TheButteryNoodle

TheButteryNoodle OP t1_iyo7url wrote

Right. Model parallelization was one of my concerns with any type of dual GPU setup as it can be a hassle at times and isn't always suitable for all models/use cases.

As for the A100, the general plan was to purchase a card that still has Nvidia's Manufacturer Warranty active (albeit that may be a bit tough at that price point). If there is any type of extended warranty that I could purchase, whether it's from Nvidia or a reputable third party, I would definitely be looking into those. In general, if the A100 was the route I would be going, there would be some level of protection purchased, even if it costs a little bit more.
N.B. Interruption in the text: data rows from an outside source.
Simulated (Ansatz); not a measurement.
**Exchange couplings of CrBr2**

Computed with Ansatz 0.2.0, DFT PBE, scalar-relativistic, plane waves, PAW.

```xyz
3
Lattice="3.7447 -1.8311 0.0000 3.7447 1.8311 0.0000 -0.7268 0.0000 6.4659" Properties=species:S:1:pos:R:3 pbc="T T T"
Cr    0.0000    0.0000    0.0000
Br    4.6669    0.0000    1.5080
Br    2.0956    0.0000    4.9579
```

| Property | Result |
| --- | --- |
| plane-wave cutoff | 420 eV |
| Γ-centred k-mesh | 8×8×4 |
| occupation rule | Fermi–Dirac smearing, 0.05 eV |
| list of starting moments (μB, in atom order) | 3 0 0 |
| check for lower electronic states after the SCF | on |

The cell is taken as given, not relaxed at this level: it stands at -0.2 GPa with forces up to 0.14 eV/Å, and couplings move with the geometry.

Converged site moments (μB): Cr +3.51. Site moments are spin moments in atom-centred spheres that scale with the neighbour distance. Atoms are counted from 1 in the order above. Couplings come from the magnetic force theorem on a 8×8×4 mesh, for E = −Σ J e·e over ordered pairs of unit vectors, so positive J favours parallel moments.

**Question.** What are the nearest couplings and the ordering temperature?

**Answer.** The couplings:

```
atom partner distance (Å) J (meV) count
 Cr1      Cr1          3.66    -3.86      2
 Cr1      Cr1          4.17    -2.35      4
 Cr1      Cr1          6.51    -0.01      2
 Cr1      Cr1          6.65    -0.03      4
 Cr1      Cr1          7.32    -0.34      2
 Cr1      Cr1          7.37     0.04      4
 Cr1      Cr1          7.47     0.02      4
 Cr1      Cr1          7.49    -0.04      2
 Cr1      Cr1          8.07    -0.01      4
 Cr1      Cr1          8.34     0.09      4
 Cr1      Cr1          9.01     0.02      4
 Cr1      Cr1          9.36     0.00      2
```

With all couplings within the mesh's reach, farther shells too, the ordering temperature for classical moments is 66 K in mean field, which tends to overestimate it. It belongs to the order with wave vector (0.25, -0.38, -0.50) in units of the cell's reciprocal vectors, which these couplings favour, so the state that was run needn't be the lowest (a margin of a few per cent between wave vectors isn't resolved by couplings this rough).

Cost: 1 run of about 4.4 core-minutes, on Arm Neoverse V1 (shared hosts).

As for the cooling, you're right... that is another pain point to consider. The case that I currently have is a fractal design torrent. In this case I have 2 180mm fans in the front, 3 140mm fans at the bottom, and then a 120mm exhaust fan at the back. I would hope that these fans alongside an initial blower fan setup would provide sufficient airflow. However, if it doesn't, I would likely move again to custom water cooling.

What I'm not sure though is how close the performance of the RTX 6000 ADA comes to an A100. If the performance difference isn't ridiculous for fp16 and fp32, then it would likely make sense to lean toward the 6000. Also, there is the fp8 performance for the 6000 with CUDA 12 being right around the corner.

2

TheButteryNoodle OP t1_iynr0g4 wrote

Hey there! Thanks for the response! I'm a little bit of a novice when it comes to how nvlink works, but wouldn't you still need to use model parallelization to fit a model over 24GB with 2x 3090s connected via nvlink? I thought they would effectively still show as two different devices, similar to 2 4090s; of course the benefit here being that the nvlink bridge directly connects the two gpus instead of going over pcie. Not too knowledgeable about this, so please feel free to correct me if I'm wrong!

1